The Employment Appeal Tribunal (EAT) confirmed that a tribunal is entitled to differentiate between a final salary pension scheme and a money purchase scheme when awarding compensation to an unfairly dismissed employee.
In the February case of Roberts v Aegon UK Corporate Services Ltd, the EAT was asked to confirm how pension loss should be treated where the dismissed employee, Ms Roberts, had previously been a member of the employer's final salary scheme. Following her dismissal, Ms Roberts did in fact obtain alternative employment, which, ignoring the value of pension benefits, provided a better remuneration package in terms of salary and other, non-pension, benefits. However, in relation to pension provision, the new employment provided only for contributions to a money purchase scheme.
The new employment was subsequently terminated. The Tribunal determined that although Ms Roberts' new employment had brought to an end any possible ongoing loss of earnings claim against her former employer, there was still ongoing pension loss by reason of the different nature of the pension provision. Therefore Ms Roberts was still entitled to claim for loss of pension.
The employer appealed on the basis that the Tribunal should have taken the same view for pension loss as for other loss of earnings. The employer said the Tribunal should not have separated out the two components, particularly as if one carried out an arithmetic exercise in comparing the better remuneration at the new employer with the less favourable pension arrangements, Ms Roberts was allegedly still better off with the package being offered by the new employer.
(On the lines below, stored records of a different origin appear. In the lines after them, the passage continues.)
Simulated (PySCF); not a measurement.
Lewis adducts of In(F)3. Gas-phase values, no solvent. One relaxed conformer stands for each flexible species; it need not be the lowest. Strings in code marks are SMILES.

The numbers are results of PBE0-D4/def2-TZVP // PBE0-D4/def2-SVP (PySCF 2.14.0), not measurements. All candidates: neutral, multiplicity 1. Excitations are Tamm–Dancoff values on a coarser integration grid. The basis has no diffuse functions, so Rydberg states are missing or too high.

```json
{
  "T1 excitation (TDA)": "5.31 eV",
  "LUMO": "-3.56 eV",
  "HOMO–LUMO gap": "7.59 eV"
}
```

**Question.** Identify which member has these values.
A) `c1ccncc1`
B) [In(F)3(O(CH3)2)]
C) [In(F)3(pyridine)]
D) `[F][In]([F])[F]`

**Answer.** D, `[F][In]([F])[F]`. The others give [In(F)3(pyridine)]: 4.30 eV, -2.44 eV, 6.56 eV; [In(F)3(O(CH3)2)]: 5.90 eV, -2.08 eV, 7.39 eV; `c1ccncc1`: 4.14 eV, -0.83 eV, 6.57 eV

The Tribunal had noted that final salary schemes are "being eased out in the private sector and it is unlikely that the claimant will find employment in which she will have the benefit of a final salary scheme". Indeed, an employment expert had given oral evidence that any new employment would more than likely involve a money purchase scheme, rather than offering a final salary pension.
The Tribunal considered whether it had to "throw in the pension loss with the loss of other benefits and then to compare the whole old remuneration package with the new remuneration package, and if the new package was the same or more than the old to conclude that the pension loss had ceased when the claimant obtained the new employment". It determined that the answer to both questions was in the negative. The pension loss stemmed from the fact that Ms Roberts enjoyed the benefit of a final salary pension which was lost when she was unfairly dismissed and was unlikely to be obtained again in any other new employment. As such, it was a continuing loss (even though it could be reduced by obtaining the benefit of a money purchase scheme and/or higher salary in the future) and did not simply cease as and when Ms Roberts gained new employment.
The EAT agreed with the Tribunal's approach, stating that the Tribunal was entitled to form the view that the loss of a final salary pensions scheme was a very significant factor, the loss of which could not be quantified in purely monetary terms. The EAT said "it is well known that in a final salary scheme the risk is very much on the employer and the reverse is true as far as the money purchase scheme is concerned and we are quite certain that it was in particular that element of risk the Tribunal must have had in mind." In fact, the EAT considered that the loss of a final salary scheme benefit would have continued for so long as the Tribunal determined that Ms Roberts' employment with her former employer would have continued, namely, up to the age of 50.
Consequently, Ms Roberts was entitled to compensation for loss of pension up to that point.
It is clear the EAT considers that a Tribunal is able to compensate unfairly dismissed employees for loss of final salary pension rights beyond the period for loss of salary and other benefits and that the value of the final salary benefits is considered separately. This could pose a significant cost in unfair dismissal claims, particularly in the current market where dismissed employees may feel more likely to sue former employers. It could also pose a significant cost where the dismissed employee has a considerable period of time left to go to retirement and where any discrimination element removes the compensation cap!
Interestingly, although the EAT discussed the fact that final salary schemes are being "eased out" (as they put it), there was no discussion of the fact that many final salary schemes are in fact terminating future rights for existing employees, with the result that there is no guarantee that Ms Roberts would continue to enjoy the benefits of a final salary scheme, even if she had not been dismissed. In fact, given the current economic climate and deficits affecting pension funds, it is likely that not only will final salary schemes be "eased out", but that more and more simply close for future benefit, even to existing members.
Permission for leave to appeal is currently being sought and it will be interesting to see what the Court of Appeal decides. Employers should prepare mitigation arguments carefully!